Republicans quickly learned that the “Solid South” no longer gave them a lock
on the Electoral College.
In the subsequent
years, Florida, then Colorado and Virginia, also came into play in presidential
elections as their minority populations increased ― to the point where
demographics now actually favor a Democrat over a Republican.
Ironically, Trump’s
racially polarizing candidacy could actually accelerate that shift. North
Carolina, which President Barack Obama narrowly won in 2008 but narrowly lost
four years later, currently is leaning slightly toward Clinton. Georgia could
also wind up closer than the 8-point win for Mitt Romney in 2012, while
traditionally red Arizona, with its large Mexican-American population, could
actually break for Clinton.
As it happens, this
was exactly the sort of demographic change the party warned about in its 2013
report. Between 2000 and 2012, the Republican presidential candidate got
between 87 and 88 percent of his total votes from white people. But as the
electorate has gradually become less white, white votes are no longer enough to
win. Only once in the past six elections has the GOP candidate won the popular
vote: 2004, when George W. Bush took 43 percent of the Hispanic vote. In the
2012 election, Romney won only 27 percent of that vote.
“The nation’s
demographic changes add to the urgency of recognizing how precarious our
position has become,” the report stated. “According to the Pew Hispanic Center,
in 2050, whites will be 47 percent of the country while Hispanics will grow to
29 percent and Asians to 9 percent.”
Minority Outreach Undone By Trump
At the RNC’s meeting in Boston the summer after the 2012 loss to
Obama, party Chairman Reince Priebus fairly scolded Romney for suggesting
during the primary season that immigrants living in the country illegally
should “self-deport.”
“Using the word
‘self-deportation’ ― I mean, it’s a horrific comment to make,”Priebus said.
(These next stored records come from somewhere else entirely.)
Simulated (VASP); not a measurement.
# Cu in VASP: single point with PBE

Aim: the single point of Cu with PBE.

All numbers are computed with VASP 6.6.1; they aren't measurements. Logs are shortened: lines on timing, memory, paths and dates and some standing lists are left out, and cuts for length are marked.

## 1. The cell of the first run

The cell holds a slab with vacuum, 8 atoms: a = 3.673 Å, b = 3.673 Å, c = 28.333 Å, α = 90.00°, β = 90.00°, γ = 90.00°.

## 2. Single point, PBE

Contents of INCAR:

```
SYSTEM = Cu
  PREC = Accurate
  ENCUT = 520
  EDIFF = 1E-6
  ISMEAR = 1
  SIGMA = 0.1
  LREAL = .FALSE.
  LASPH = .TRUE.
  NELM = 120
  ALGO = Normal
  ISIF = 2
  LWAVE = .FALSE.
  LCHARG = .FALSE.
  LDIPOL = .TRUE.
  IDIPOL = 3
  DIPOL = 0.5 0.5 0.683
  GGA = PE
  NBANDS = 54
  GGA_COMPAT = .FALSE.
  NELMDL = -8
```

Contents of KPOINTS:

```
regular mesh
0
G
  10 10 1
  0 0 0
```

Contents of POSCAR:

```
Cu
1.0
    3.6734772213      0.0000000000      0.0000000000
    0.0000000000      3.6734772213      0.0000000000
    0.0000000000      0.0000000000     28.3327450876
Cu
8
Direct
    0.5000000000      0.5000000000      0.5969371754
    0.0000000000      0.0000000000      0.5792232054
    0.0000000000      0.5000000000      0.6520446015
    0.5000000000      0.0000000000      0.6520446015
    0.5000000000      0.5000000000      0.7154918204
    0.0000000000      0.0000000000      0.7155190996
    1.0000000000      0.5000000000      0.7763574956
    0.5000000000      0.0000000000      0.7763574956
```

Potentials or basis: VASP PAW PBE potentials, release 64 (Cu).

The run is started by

“It’s not something that has anything to do with our party. But when a
candidate makes those comments, obviously it hurts us.”
For party leaders, the
need to adapt was not only for the next presidential election, but for the
presidential elections in decades to come. Mainstream Republicans got behind a
comprehensive immigration overhaul, as the “autopsy” recommended, and watched it
pass the Senate only to founder in the House as the party’s disproportionately
Southern, disproportionately working-class base revolted.
In perhaps the most
ominous sign of where things were headed, Florida Sen. Marco Rubio (R), a
co-sponsor of the bill in that chamber, reversed himself and opposed it as he
positioned himself for his presidential run.
The rejection of the
party’s received wisdom was complete when Trump in his announcement speech
called undocumented immigrants from Mexico “rapists” (although he allowed that
some might be good people) and promised to build a wall along the southern
border. In the coming months, he vowed to ban Muslims from entering the United
States as a response to terrorist attacks, declined at first to criticize
former KKK leader David Duke, and most recently defended the use of an image
that resembled the Star of David badge that Nazis forced Jews to wear in
Hitler’s Germany before they systematically rounded them up and murdered them.
Even this week, when
offered the opportunity to speak at the NAACP conference in Cincinnati ― a mere
30 minutes away on his 757 jet ― Trump declined, even though he was afforded
the flexibility to speak at the time and day of his choosing. Every recent GOP
nominee has spoken at the conference, going back to George W. Bush in 2000.
The promise to “take
our country back” and “make America great again” appeals to lesser-educated
whites who wish for a return to an era when a college degree was not necessary
to earn a middle-class living and the population was overwhelmingly white, said
Alan Abramowitz, a demographer at Emory University. “He’s trying to appeal to a
sense of displacement, a sense of being left out, of being left behind,” he
said. “Elect me and we’ll finally have a leader who will undo all these
terribles.”
Priebus, in the wake
of a new poll showing Trump’s overall standing with Latinos down to 14 percent, told Fox News on Sunday that Trump appreciates the
need to do better.
“I know Donald Trump’s
going to be doing a Hispanic engagement tour coming up soon,” Priebus said. “He
understands we need to grow the party ― it’s the party of the open door,
tone, rhetoric, spirit ― all those things matter when communicating to the
American people.”
That statement,
though, is somewhat of a departure from the party’s typical response since
Trump became the presumptive nominee, which is to ignore the Growth and Opportunity
Project report and the long-term strategy behind it. Instead, they focus on the
tactics for this coming election, and how, despite everything, Trump can still
triumph by winning big among white working-class voters in places like
Pennsylvania and Ohio and Wisconsin.
RNC members and
officials, in fact, even insist that Trump will exceed expectations among
Latino and African-American voters, his rhetoric to date and current polling
notwithstanding.
Helen Aguirre Ferre,
who took over as head of Hispanic communications after theprevious director quit
because of her distaste for Trump, said Latino voters are interested
in more than just immigration, and that many will be receptive to his message
on jobs and national security.
Even in her hometown
of Miami, where two of the three Cuban-American members of Congress have
disavowed Trump, Ferre said Trump has the potential to do well. She pointed to
his 22 percent showing in Miami-Dade County, Rubio’s home, in the March 15
primary. “I think that speaks volumes,” she said, adding that Trump’s campaign
will work hard to win over those Latino voters in November. “I think they’re
waiting to be courted.”
And North Carolina’s Ada
Fisher, one of only a handful of African-American RNC members, said Trump will
exceed expectations with black voters, too. “I think Trump will do quite fine.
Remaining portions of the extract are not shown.